More than 900 young leaders and Government representatives gathered at the United Nations Headquarters in New York this week for the annual ECOSOC Youth Forum. The meetings this year focused on the instrumental role that young people play in the implementation and realization of the 2030 Agenda for Sustainable Development.

At the opening of the event, Deputy Secretary-General Jan Eliasson reminded youth delegates about the large responsibility that falls upon their generation:

“I ask you to take an active role in your societies. Engage your friends and colleagues. Commit your leaders and societies to action,” Eliasson said. “The UN needs your talent and energy to mobilize all in order to achieve the SDGs by 2030.”

Wu Hongbo, UN Under-Secretary-General for Economic and Social Affairs also echoed the instrumental role of youth in the success of the agenda.

“From employment to peace building, from volunteerism to electoral participation, from digital activism to sport, youth engagement in every aspect of life is critical to sustainable development,” he said.

ECOSOC Youth Forum 2In line with Sustainable Development Goal 8, and addressing the continuous alarming level of youth unemployment globally, the International Labour Organization used the youth forum as a platform to launch the new UN Global Initiative on Decent Jobs for Youth, aiming to generate quality employment for young people and assist in the transition from school to work.

The initiative will establish a partnership between UN agencies, governments, the public and private sector, academic institutions and youth groups, finding a productive and lasting place for youth in the global economy.

“Your voices reflect the aspirations of young people everywhere,” Guy Ryder, Director-General of the International Labour Organization said, addressing the youth delegates in the room. “And your voices must be heard, and they must be acted upon.”

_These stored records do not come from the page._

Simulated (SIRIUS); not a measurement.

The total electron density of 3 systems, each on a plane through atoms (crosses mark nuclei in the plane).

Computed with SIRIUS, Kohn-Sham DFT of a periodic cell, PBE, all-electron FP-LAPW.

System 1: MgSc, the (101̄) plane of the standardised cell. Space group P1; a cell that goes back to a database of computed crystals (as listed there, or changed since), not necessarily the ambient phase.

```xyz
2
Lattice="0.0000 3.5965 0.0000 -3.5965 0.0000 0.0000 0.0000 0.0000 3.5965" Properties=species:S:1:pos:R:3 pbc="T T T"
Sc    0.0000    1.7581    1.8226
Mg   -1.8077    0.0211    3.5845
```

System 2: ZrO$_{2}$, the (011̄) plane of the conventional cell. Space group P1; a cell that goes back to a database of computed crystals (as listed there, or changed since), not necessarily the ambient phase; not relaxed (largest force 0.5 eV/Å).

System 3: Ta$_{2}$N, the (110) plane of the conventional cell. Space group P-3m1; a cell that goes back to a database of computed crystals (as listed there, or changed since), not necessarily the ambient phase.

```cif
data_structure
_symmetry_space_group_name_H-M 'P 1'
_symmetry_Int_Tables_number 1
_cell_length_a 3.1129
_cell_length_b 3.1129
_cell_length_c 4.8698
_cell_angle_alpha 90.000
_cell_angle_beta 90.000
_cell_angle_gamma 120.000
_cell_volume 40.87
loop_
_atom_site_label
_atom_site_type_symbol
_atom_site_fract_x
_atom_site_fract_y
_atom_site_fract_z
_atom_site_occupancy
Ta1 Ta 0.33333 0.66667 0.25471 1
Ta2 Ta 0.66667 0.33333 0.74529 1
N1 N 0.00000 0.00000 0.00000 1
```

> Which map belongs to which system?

Worldwide, young people under the age of 24 are three times more likely to be unemployed than adults, and those who do have work are often not paid enough to escape poverty. This “working poverty” affects as many as 169 million young people.

As the generation that will play a large role in advocating an implementing the 2030 development agenda, youth representatives showed up to the forum with a strong sense of commitment to the goals.

“Youth today represent half of the world population,” UN Secretary-General''s Special Envoy on Youth Ahmad Alhendawi pointed out. “They bring innovation, they bring a sense of imagination. They bring also the determination and the energy of young people, and they bring fresh ideas on how we can tackle some of these problems.”

The youth forum, in its fifth session this year, turned out to be a powerful platform for brainstorming, passionate debate and informed discussion between youth representatives and policy makers. The discussions showed a strong willingness on the part of the youth to be recognized as actors of societal change, capable of moving the 2030 Agenda forward, provided that they are given space and some means for such involvement. Ministers and senior officials were also forthcoming in presenting national initiatives to give a voice to the youth.

After two days, the delegates returned to their home countries and their communities, bringing with them invaluable knowledge on how to be influential advocates for the development agenda that will aim to change the world over the next 15 years.

“Now comes the real test: making it happen, making it a reality,” Eliasson reminded the young leaders. “Our work begins with you now, with us together at the start of the first year of implementation.”